An Ode to Lobster Rolls

Lobster roll, lobster roll, wherefore art thou my obsession, lobster roll? (Don’t you dare grimace at the allusion — If anything on this stale, flat, unprofitable earth is worthy of Shakespearean praise, it’s Boston’s euphoric take on the culinary masterpiece that is the lobster roll).

If you’re a reluctant child of the landlocked midwest like me, you probably have no idea what a lobster roll even is. Of course, you can imagine one: a perfectly crisp french roll with cold mayonnaise-slathered lobster tucked comfortably between the dough’s yeasty folds. (Excuse me, you get your mind out of the gutter, you Freudian, you!). And tragically, unless you find yourself squarely planted in the Northeast’s gastronomic promised land, imagination is the only tool you have at your disposal with which to seek lobster-induced nirvana.

Boston is to lobster rolls as Forrest Gump is to shrimp.

But we’re in Boston, baby! Where else besides Maine — damn you, Maine — is the lobster this good? Ab-sol-ute-ly-no-where. Boston is to lobster rolls as Forrest Gump is to shrimp. We’ve got cold rolls, hot rolls, plain rolls, butter rolls, fresh rolls, week-old rolls (for an extra surprise), Italian style rolls, American rolls, long rolls, short rolls, and even spicy rolls, all just waiting for you to roll through. As for my personal favorites, which, let’s be honest, are really the objective bests of Boston: You’ve got the hot roll at The Mare in Little Italy and the cold roll at James Hook & Co. near The Seaport District. If you leave Boston without trying at least one of these rolls, can you even say you ever visited?

Let’s reiterate: I’m from Oklahoma. I was raised on the manly man’s bleeding red meat: all the barbecued pork and beef my cholesterol-clogged young heart could tolerate. Vegetables? Seafood? Fruits? Salads? Only if you’re a plebeian content with eating the refuse of the red-blooded America. I was verbose in the carnivore’s vocabulary, and by my mid-teens I was ready to expand my mind and touch fingers with God.

Luke Williams | Lets Go It was love at first bite.

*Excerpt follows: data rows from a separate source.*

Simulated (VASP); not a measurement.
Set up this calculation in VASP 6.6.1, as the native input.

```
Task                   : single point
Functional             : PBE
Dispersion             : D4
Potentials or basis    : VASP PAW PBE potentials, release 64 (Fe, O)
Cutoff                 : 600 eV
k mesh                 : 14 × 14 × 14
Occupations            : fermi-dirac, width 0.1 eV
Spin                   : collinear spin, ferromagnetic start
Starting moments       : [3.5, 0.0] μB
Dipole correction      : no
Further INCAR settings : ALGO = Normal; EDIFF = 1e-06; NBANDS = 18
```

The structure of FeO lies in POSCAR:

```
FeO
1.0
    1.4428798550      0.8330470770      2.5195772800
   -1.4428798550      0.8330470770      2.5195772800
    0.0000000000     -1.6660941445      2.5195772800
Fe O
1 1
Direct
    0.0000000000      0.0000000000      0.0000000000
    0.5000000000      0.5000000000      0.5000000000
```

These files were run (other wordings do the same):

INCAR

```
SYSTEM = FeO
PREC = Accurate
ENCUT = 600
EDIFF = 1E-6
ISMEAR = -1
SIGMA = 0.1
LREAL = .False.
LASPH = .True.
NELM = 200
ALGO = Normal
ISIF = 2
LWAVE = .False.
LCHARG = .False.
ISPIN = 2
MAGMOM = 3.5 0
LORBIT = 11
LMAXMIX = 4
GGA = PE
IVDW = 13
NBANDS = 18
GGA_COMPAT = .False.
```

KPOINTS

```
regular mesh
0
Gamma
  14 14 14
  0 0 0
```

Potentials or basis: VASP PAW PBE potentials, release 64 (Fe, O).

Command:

More specifically, I was 16 when I first came to Boston and tried the James Hook & Co. lobster roll. Suffice to say, it changed my life. Statistics tells me that correlation doesn’t imply causation, but here’s some causation for you anyway: Within weeks of inhaling more Boston lobster rolls than I’m proud of and making my sorry way back to Oklahoma, I began eating *gasp* salad. And seafood, or at least what passes as seafood in Oklahoma. And fruits, and vegetables, pad thai, curry, tikka masala, bibimbap, and, god-forbid, tofu. Dean Khurana likes to tell us at Harvard that our academic journey will be a transformative experience — I will be the first to say you can buy one of those at 440 Atlantic Ave., Boston, MA for $25, relatively cheap, you know, compared to my $250,000 odd academic journey. Hell, you don’t even have to bother with going to that address, James Hook & Co. delivers to different states. (Yes, I may have had one birthday celebration where lobster rolls were bestowed gloriously upon me in the midst of Oklahoma’s barren wasteland).

Upon arriving at Boston for my freshman year of college, I affected another stark change: I had been vegan for almost an entire year before college, and the lobster played an instrumental part in reintroducing seafood and chicken into my diet. Maybe this change wasn’t for the best, or maybe it was, but on the very reliable basis of my anecdotal evidence I proclaim to you, to any visitor of Boston, that the lobster roll is an icon, a legend, a transcendent object to be missed only at your own peril. After all, to quote The Bard one last time, there is no darkness like ignorance.